Книга: Linux Network Administrator Guide, Second Edition

Ethernet Autoprobing

Ethernet Autoprobing

Many of the Linux Ethernet drivers are smart enough to know how to search for the location of your Ethernet card. This saves you having to tell the kernel where it is manually. The Ethernet HOWTO lists whether a particular driver uses autoprobing and in which order it searches the I/O address for the card.

There are three limitations to the autoprobing code. First, it may not recognize all cards properly. This is especially true for some of the cheaper clones of common cards. Second, the kernel won't autoprobe for more than one card unless specifically instructed. This was a conscious design decision, as it is assumed you will want to have control over which card is assigned to which interface. The best way to do this reliably is to manually configure the Ethernet cards in your machine. Third, the driver may not probe at the address that your card is configured for. Generally speaking, the drivers will autoprobe at the addresses that the particular device is capable of being configured for, but sometimes certain addresses are ignored to avoid hardware conflicts with other types of cards that commonly use that same address.

PCI network cards should be reliably detected. But if you are using more than one card, or if the autoprobe should fail to detect your card, you have a way to explicitly tell the kernel about the card's base address and name.

At boot time you can supply arguments and information to the kernel that any of the kernel components may read. This mechanism allows you to pass information to the kernel that Ethernet drivers can use to locate your Ethernet hardware without making the driver probe.

If you use lilo to boot your system, you can pass parameters to the kernel by specifying them through the append option in the lilo.conf file. To inform the kernel about an Ethernet device, you can pass the following parameters:

ether=irq,base_addr,[param1,][param2,]name

The first four parameters are numeric, while the last is the device name. The irq, base_addr, and name parameters are required, but the two param parameters are optional. Any of the numeric values may be set to zero, which causes the kernel to determine the value by probing.

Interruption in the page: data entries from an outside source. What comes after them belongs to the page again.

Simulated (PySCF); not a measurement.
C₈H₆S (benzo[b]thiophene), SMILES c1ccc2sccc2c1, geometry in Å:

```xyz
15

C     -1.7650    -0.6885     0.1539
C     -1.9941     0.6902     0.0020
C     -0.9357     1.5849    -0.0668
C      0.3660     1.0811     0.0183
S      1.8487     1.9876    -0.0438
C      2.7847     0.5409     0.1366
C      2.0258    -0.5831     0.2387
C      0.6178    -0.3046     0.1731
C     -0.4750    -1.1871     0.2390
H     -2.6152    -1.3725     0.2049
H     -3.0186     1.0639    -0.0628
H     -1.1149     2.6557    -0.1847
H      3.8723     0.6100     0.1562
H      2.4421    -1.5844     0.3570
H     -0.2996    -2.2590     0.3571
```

The first parameter sets the IRQ assigned to the device. By default, the kernel will try to autodetect the device's IRQ channel. The 3c503 driver, for example, has a special feature that selects a free IRQ from the list 5, 9, 3, 4 and configures the card to use this line. The base_addr parameter gives the I/O base address of the card; a value of zero tells the kernel to probe the addresses listed above.

Different drivers use the next two parameters differently. For shared-memory cards, such as the WD80x3, they specify starting and ending addresses of the shared memory area. Other cards commonly use param1 to set the level at which debugging information is displayed. Values of 1 through 7 denote increasing levels of verbosity, while 8 turns them off altogether; 0 denotes the default. The 3c503 driver uses param2 to choose between the internal transceiver (default) or an external transceiver (a value of 1). The former uses the card's BNC connector; the latter uses its AUI port. The param arguments need not be included at all if you don't have anything special to configure.

The first non-numeric argument is interpreted by the kernel as the device name. You must specify a device name for each Ethernet card you describe.

If you have two Ethernet cards, you can have Linux autodetect one card and pass the second card's parameters with lilo, but you'll probably want to manually configure both cards. If you decide to have the kernel probe for one and manually configure the second, you must make sure the kernel doesn't accidentally find the second card first, or else the other one won't be registered at all. You do this by passing lilo a reserve option, which explicitly tells the kernel to avoid probing the I/O space taken up by the second card. For instance, to make Linux install a second Ethernet card at 0x300 as eth1, you would pass the following parameters to the kernel:

reserve=0x300,32 ether=0,0x300,eth1

The reserve option makes sure no driver accesses the second card's I/O space when probing for some device. You may also use the kernel parameters to override autoprobing for eth0:

reserve=0x340,32 ether=0,0x340,eth0

You can turn off autoprobing altogether. You might do this, for example, to stop a kernel probing for an Ethernet card you might have temporarily removed. Disabling autoprobing is as simple as specifying a base_addr argument of -1:

ether=0,-1,eth0

To supply these parameters to the kernel at boot time, you enter the parameters at the lilo "boot:" prompt. To have lilo give you the "boot:" at the prompt, you must press any one of the Control, Alt or Shift keys while lilo is booting. If you press the Tab key at the prompt, you will be presented with a list of kernels that you may boot. To boot a kernel with parameters supplied, enter the name of the kernel you wish to boot, followed by a space, then followed by the parameters you wish to supply. When you press the Enter key, lilo will load that kernel and boot it with the parameters you've supplied.

To make this change occur automatically on each reboot, enter the parameters into the /etc/lilo.conf using the append= keyword. An example might look like this:

boot=/dev/hda
root=/dev/hda2
install=/boot/boot.b
map=/boot/map
vga=normal
delay=20
append="ether=10,300,eth0"
image=/boot/vmlinuz-2.2.14
label=2.2.14 read-only

After you've edited lilo.conf, you must rerun the lilo command to activate the change.